Bug #45012 my_like_range_cp932 generates invalid string
Submitted: 21 May 19:06 Modified: 22 Jun 14:01
Reporter: Sergei Golubchik
Status: In progress
Category:Server: Charsets Severity:S2 (Serious)
Version:4.1, 5.0, 5,1, 6.0 bzr OS:Any
Assigned to: Ramil Kalimullin Target Version:5.1+
Triage: Triaged: D2 (Serious)

[21 May 19:06] Sergei Golubchik
Description:
my_like_range_cp932() uses 0xFF as a max_sort_char, but it's not a valid cp932 character.
As a result my_like_range_cp932 generates invalid cp932 string, which is then passed down
to a storage engine in records_in_range().

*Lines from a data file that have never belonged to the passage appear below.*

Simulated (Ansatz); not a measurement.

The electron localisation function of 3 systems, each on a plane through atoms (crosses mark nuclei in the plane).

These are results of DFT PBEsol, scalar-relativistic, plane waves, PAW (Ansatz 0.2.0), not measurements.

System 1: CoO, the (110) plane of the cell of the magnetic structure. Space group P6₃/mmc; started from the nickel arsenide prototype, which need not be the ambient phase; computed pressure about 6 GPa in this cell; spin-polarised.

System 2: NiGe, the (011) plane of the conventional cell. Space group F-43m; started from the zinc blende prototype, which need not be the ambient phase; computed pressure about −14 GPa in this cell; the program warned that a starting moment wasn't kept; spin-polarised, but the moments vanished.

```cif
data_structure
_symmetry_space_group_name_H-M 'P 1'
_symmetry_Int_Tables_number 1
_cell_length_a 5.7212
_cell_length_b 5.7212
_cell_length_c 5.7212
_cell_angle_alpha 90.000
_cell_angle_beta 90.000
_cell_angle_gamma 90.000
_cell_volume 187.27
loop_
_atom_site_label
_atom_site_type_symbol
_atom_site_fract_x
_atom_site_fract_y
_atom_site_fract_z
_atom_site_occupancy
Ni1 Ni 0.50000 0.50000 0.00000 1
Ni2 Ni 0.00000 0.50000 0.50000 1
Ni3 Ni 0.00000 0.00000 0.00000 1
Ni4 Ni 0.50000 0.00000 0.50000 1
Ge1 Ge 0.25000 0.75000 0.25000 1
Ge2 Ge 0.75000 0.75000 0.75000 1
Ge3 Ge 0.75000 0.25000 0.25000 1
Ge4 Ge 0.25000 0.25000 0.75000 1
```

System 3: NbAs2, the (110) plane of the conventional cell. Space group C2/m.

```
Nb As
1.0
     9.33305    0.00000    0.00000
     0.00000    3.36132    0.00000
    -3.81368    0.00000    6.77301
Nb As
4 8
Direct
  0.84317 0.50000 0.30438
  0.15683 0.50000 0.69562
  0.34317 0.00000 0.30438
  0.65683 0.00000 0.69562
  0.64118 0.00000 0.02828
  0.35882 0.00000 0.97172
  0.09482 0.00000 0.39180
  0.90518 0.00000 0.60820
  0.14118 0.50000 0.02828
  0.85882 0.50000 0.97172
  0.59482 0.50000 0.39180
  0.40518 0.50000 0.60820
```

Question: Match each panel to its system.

In particular, DB2 engine doesn't like invalid strings.
See http://lists.mysql.com/internals/36709

How to repeat:
.
[22 May 10:53] Sveta Smirnova
Thank you for the report.

Verified as described.
[22 May 16:00] Tim Clark
Additionally, the following character sets appear to have a similar problem:
big5
euckr
gb2312
gbk
sjis
tis620
ujis
[22 May 22:19] Tim Clark
I wanted to note that this problem is visible with MyISAM also, via a warning:

>CREATE TABLE t1 (c char(10), v varchar(20), index(c), index(v)) collate big5_chinese_ci
engine=myisam;
>insert into t1 values ("abc","def"),("abcd", "def"),("abcde","defg"),("aaaa","bbbb");
>select * from t1 force index(v) where v like "x%";
Empty set, 1 warning (0.02 sec)
>show warnings;
+---------+------+-------------------------------------------------------------------------------+
| Level   | Code | Message                                                               
       |
+---------+------+-------------------------------------------------------------------------------+
| Warning | 1366 | Incorrect string value: '\xFF\xFF\xFF\xFF\xFF\xFF...' for column 'v'
at row 1 |
+---------+------+-------------------------------------------------------------------------------+
[1 Jun 23:10] Tim Clark
Not sure whether this should be put in a different bug report, but I believe that the
max_sort_char (0xFFFF) for the ucs2_* collations is also invalid according to the Unicode
specification (max valid is 0xFFFD).